A low-rank algorithm for strongly damped wave equations with visco-elastic damping and mass terms

TL;DR

This paper develops a low-rank numerical algorithm for strongly damped wave equations with visco-elastic damping and mass terms, demonstrating robustness, accuracy, and second-order convergence through numerical experiments.

Contribution

It introduces a novel low-rank algorithm combining Strang splitting and dynamical low-rank approach for complex damped wave equations.

Findings

The algorithm is robust and accurate.

It achieves second-order convergence in time.

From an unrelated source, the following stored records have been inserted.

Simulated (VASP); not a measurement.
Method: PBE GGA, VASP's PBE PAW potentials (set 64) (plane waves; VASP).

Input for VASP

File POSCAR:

Numerical experiments confirm effectiveness.

Abstract

Damped wave equations have been used in many real-world fields. In this paper, we study a low-rank solution of the strongly damped wave equation with the damping term, visco-elastic damping term and mass term. Firstly, a second-order finite difference method is employed for spatial discretization. Then, we receive a second-order matrix differential system. Next, we transform it into an equivalent first-order matrix differential system, and split the transformed system into three subproblems. Applying a Strang splitting to these subproblems and combining a dynamical low-rank approach, we obtain a low-rank algorithm. Numerical experiments are reported to demonstrate that the proposed low-rank algorithm is robust and accurate, and has second-order convergence rate in time.